Friday, March 31, 2006

Supporter of Bush’s Guest Worker Program

I support President George W. Bush’s immigration program which would provide a guest worker program which would allow workers to move back and forth across the border, and not trapped in the USA even if they preferred to spend most of the year in Mexico.

The US Senate Judiciary Committee reported out a bill that would strengthen border security, require illegal immigrants to identify themselves, pass a background check, pay a fine and any back taxes, required to learn English and, only if their employer cannot fill the job with an American citizen be legally employed.

I think it’s unfair to call this amnesty. After admitting to have committed a crime, the slate may be wiped clean, but not immediately. Their penalty, as in many non-violent crimes, is to pay a fine. Importantly, there is a path to citizenship, but after those already in line for legal naturalization.

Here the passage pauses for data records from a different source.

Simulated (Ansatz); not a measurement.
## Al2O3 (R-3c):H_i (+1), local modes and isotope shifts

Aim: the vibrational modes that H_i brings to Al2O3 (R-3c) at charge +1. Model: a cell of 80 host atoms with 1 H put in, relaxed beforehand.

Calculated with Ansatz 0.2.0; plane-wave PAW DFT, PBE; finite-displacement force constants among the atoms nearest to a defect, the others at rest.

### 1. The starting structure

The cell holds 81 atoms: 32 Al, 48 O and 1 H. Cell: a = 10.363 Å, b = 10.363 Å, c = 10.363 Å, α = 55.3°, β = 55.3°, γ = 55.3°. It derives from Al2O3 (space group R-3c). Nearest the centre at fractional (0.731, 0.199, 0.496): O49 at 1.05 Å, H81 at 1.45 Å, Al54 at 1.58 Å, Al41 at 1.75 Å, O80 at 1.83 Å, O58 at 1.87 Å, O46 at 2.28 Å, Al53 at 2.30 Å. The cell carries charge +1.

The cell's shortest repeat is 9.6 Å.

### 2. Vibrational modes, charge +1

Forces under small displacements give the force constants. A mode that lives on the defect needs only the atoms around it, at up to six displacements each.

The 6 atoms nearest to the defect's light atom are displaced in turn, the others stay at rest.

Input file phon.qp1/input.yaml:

I would add two additional provisions to this law:
■ No longer would children born to illegal aliens while in the United States automatically be considered US citizens
■ When naturalized, new US citizens would have to renounce their prior citizenship; no dual citizenship would be allowed

Maybe a third:
■ Require ballots in United States elections to be in English only

Some may think they know that the Constitution mandates that any person born in the United States is a citizen. See Letter-to-the-Editor to the Wall Street Journal December 7, 2005 from Dr. John C. Eastman Chapman University School of Law. He’s one of the “Smart-Guys” frequently interviewed on the Hugh Hewitt Radio Show

Subscription is required but Dr. Eastman’s letter Constitution's Citizenship Clause Misread includes:

- The 14th Amendment provides that "All persons born or naturalized in the United States, and subject to the jurisdiction thereof, are citizens . . . ."
- “The clause must therefore mean something much more -- an allegiance-owing jurisdiction.”
- “The author of the provision, Sen. Jacob Howard, announced that the clause ‘will not, of course, include foreigners’."
- “The Supreme Court first considered the clause in the Slaughter-House Cases of 1872, unanimously recognizing that the phrase ‘was intended to exclude from its operation children of . . . citizens or subjects of foreign States born within the United States’."
- “Congress retains the power to offer citizenship more broadly than the Constitution requires, of course, pursuant to its plenary authority over naturalization.”
- “..determining that the Constitution also mandates automatic citizenship to children of temporary, illegal immigrants not only presses the Constitution's text beyond the breaking point, but significantly intrudes on Congress's plenary power over naturalization.”